Home » Blog » Africa » How big’s Wikipedia? Around 23 meters, near as I can tell.

How big’s Wikipedia? Around 23 meters, near as I can tell.

I’ve been reading UserFriendly since the third or fourth day it’s been online. JD “Illiad” Frazier was good enough to feature Geekcorps prominently on the site, helping us recruit dozens of volunteers. But I read less out of loyalty and more because he periodically makes me laugh so hard I fall out of my chair.

The cartoon is a reference to a recent Reuters story where Wikipedia founder Jimmy Wales talks about plans to create a static version of the encyclopedia for distribution in the developing world.

This isn’t exactly a breaking news story: Jimmy’s said from the start of the project that he was trying to create a free encyclopedia that could be distributed to people offline. There’s a page on Wikipedia – Pushing to 1.0 – on the topic which has been around since last November. And the project seems to focus, primarily, on creating a static version that could be distributed on CDROM or DVD, and less on partial paper versions.

(If Wikipedia were printed out, it would create a pile of pages roughly 23 meters high. According to a mid-2003 study, the average article on Wikipedia was 2,100 characters, or roughly 2KB. There are currently 804,000 English language articles. Assuming 600 words, we’re talking 3-4 KB per page. Let’s call it 7KB on both sides of a printed page. We’d need 229,714 printed pages to contain the English edition. A ream – 500 sheets of paper – is roughly 5cm thick, giving us roughly 10 pages per milimeter. The comprehensive edition, containing 1.8 million articles in 100 languages, is roughly 51 meters high…)

Illiad’s a little off when he references a single page in a local language…but not by much. The Kiswahili edition has 87 articles… Bambara just reached 68… Lingala’s up to 144.

Does this mean that Wikipedia’s a failed experiment in African languages? Probably not. Using the ‘net in Africa right now requires pretty good English or French language skills – while projects like Translate.org.za and Jambo Open Office are creating browsers and other tools in local languages, the vast majority of African net users at present are bilingual or multilingual. We’ve seen, in the middle east Wikipedia community, that many speakers who are bilingual in English and Arabic are contributing to the English wikipedia rather than the Arabic, because the Arabic wikipedia is so small, and there’s a perception that for the work to be recognized, used and appreciated, it needs to be on the widely used English encyclopedia.
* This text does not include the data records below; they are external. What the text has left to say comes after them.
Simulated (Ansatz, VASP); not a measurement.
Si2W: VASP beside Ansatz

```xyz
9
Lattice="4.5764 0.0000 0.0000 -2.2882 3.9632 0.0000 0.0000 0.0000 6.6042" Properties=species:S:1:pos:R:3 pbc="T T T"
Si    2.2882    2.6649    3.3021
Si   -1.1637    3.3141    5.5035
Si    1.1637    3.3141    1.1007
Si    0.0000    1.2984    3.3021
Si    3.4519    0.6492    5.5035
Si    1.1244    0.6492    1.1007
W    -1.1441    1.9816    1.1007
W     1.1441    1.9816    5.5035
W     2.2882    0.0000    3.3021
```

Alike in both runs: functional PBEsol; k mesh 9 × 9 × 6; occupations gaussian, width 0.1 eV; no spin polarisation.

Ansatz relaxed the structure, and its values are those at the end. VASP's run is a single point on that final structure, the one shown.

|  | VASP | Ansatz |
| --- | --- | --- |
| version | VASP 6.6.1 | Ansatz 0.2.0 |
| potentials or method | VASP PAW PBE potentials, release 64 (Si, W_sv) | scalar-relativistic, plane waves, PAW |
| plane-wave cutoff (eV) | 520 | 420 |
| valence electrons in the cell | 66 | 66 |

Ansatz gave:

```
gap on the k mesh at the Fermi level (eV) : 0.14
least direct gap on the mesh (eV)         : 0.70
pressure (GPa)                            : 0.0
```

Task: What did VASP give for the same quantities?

It’s going to be interesting to follow the development of the Swahili wikipedia. There’s a small but passionate group of Swahili language bloggers, and one of the key figures in that community, Ndesanjo Macha, has gotten involved with the Wikipedia project. If the Swahili community can mobilize to bring the Swahili wikipedia to a thousand or ten thousand entries, then perhaps it makes a good deal of sense to distribute it on CD or paper to students who wouldn’t otherwise have affordable reference materials in their native language.

7 thoughts on “How big’s Wikipedia? Around 23 meters, near as I can tell.”

  1. I was blown away by the size of the Ido encyclopedia, Steven – pretty amazing!

    At 29,435 articles, my calculations say you should be able to fit the esperanto version onto 8,410 sheets of paper. That’s a thick stack, but under a meter – you could start carrying it with you wherever you go… :-)

  2. Ethan, I’m puzzled. Why is this a good thing? Wikipedia’s deficiencies are well documented. Promoting Wikipedia in Africa is only likely to increase information asymmetries and inequality.

  3. I’ve been one of the many folks posting criticisms of Wikipedia as well on the issue of systemic bias – you can see my earlier post on Ghana and GSM and an
    earlier post on systematic bias in wikipedia
    .

    The response I’ve gotten from the community – and from Jimmy, personally – is pretty simple: “Come help us out”. I thought this was a cop-out at first… increasingly I’m inclined to think that it’s the right answer. When I complain about bias in mainstream media, there’s not much I can do – or help my friends in the developing world do – to correct that bias. With wikipedia, I’m able to how friends how to create and edit entries, correct mistakes and open new topics that aren’t being well covered.

    My support for Wikipedia is basically parallel to my support for blogging in the developing world. Yes, blogs are biased towards tech issues and against the developing world. Yes, Wikipedia’s lots weaker on Africa than on Europe. But in both cases, these are problems we’re invited to help fix.

    I also think it’s worth noting that this is probably the only option. Britannica could step up and offer their encyclopedia for free in Africa – I don’t see them doing it any time soon. I think Wales has the right idea and the right motivation, but that it’s going to take a lot of work before Wikipedia is ready for a print edition for Africa.

  4. Jimmy Wales has pointed out that 50% of all edits to the English Wikipedia are done by just 0.7% of users (615 people), and that less than 2% of users (about 1500 people) have written nearly three quarters of it – so that, in his words “500-1500 people wrote the English Wikipedia”. The point is, a pretty small number of dedicated people can produce a pretty impressive resource. You don’t need tens of thousands of contributors, and even a smaller language community can do it with if there’s leadership and inspiration.

  5. It seems to me that the idea of a print edition of Wikipedia for Africa is really backwards thinking — paper is far too expensive! Where I live in the UK I can buy a solar powered, scientific calculator for £1 (~$1.50), a price which practically everyone can afford. It seems to me that this kind of machine is not a million miles away from a solar powered, electronic book.

    Based on your own calculations (804,000 * 4KB), the answer to the question “How Big’s Wikipedia?” is actually about 1GB (about 3GB uncompressed), or put another way, about the size of a scientific calculator! I am not really suggesting that you could add 1GB into a scientific calculator without significantly increasing the cost of the thing based on today’s memory prices. But I am suggesting that this will *soon* be the most realistic way of distributing Wikipedia, Project Gutenberg, and an English learner to the school children of the world. Moore’s Law says so.

    By the way, for the purposes of this device the estimate of 3-4K a page is no longer a fair one since we are now back to wanting a hyperlinked document, rather than a purely textual one. A lean binary HTML representation would go a long way in reducing Wikipedia’s currently bloated page sizes, and might make life easier on the poor calculator. Regardless of the required size though, Moore’s Law will make short work of it.

Comments are closed.